I really would like to have a Nissan Cube (in black) with the AMC interior. (But I'm from the Netherlands and I like checkers).

Craig F. said...

Let's bear in mind, shall we, that (in the days when it took five years to design a car) this abortion must've been green-lighted by Mitt Romney's dad.


PhilAreGo@gmail.com said...

Ho-ly crap. Weeird. Now I'm trying to think if it would be good to live in a country as insane as AMC was.

Damn good find, Craigf! Thanks for the scary dreams I'm going to have.

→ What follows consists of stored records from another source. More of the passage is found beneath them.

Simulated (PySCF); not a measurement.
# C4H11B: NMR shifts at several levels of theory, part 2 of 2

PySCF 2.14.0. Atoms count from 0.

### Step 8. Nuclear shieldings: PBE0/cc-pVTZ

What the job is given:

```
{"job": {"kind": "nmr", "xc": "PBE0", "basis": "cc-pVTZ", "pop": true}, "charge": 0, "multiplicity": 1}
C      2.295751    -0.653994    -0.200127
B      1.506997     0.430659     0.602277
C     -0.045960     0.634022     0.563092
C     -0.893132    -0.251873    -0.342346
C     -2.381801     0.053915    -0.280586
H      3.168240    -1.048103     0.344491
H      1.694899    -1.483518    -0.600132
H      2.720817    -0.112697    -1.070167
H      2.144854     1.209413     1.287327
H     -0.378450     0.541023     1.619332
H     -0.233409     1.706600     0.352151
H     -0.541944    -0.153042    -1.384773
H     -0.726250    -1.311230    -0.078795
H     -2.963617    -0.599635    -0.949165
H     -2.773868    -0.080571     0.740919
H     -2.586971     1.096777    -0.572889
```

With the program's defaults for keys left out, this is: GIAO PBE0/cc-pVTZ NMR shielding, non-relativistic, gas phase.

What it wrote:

Romney The Elder was definitely behind the AMC Metropolitan, which is a favorite of mine. I have a yellow and white Johnny Lightning of that car on my desk. It was produced from 1954 to 1962: the exact tenure of Romney as CEO. Bizarre.



Steve Miller said...

Looks like the DPL was a '66 model. Design director for AMC was Richard Teague, who had worked at Packard in its last throes... After a stint at Chrysler, Teague went to AMC, where he was responsible for, among other cars, the Gremlim, the estimable AMX, and the Jeep Cherokee.

Doesn't mean he chose the dazzle camouflage fabric; Studebaker at one time touted their fabrics as selected by some fashion designer I'd never heard of. That's what happens when the marketing department roils the waters...

And who could forget Ford's effort to have poetess Marianne Moore choose the name for its Project X: the "Utopian Turtletop" probably wouldn't have sold more poorly then it did as the Edsel.

Comatoast said...

I think houndstooth is a great choice actually. I think the fact that the pattern is extremely large in comparison to most modern houndstooth textiles you find in fabric stores today is the reason it looks so clunky. It's okay Ypek. I'm from American and I like it too!